Secret CSO: Gary Hayslip, Webroot

Secret CSO: Gary Hayslip, Webroot

Name: Gary Hayslip

Company: Webroot

Job title: CISO

Date started current role: April 2017

Location: San Diego, California

Gary Hayslip is an enterprise cybersecurity expert with 17 years of experience. Currently CISO for Webroot, a provider of threat intelligence and endpoint security, he previously held multiple CISO, IT Director and Senior Network Architect roles for the City of San Diego, the U.S. Navy and the U.S. Government.

What was your first job? My first job at 16 years old was that of a fry cook for Krystals Hamburger restaurant. My first IT related job was when I was active duty for the US Navy and I was a Website Builder and Network Technician.   

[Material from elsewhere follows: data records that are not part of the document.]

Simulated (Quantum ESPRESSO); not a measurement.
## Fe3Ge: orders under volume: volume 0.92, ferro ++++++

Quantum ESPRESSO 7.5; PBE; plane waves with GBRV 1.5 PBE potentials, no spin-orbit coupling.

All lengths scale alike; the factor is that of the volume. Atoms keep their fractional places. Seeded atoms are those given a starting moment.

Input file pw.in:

How did you get involved in cybersecurity? I originally was involved with software development and network engineering. Then as I was doing those jobs in the military I was expected to start implementing security controls for the networks I was managing and this gave me my first look into the world of cybersecurity.

What was your education? Do you hold any certifications? What are they? I have a Bachelor of Science degree in Information Systems Management, from the University of Maryland and a Master's in Business Management from San Diego State University. I hold several certifications to include CISSP, CISA and CRISC. I also have an Advanced Computer Security Professional Certificate from Stanford and a Senior Systems Managers Certification from the U.S. Naval Postgraduate School.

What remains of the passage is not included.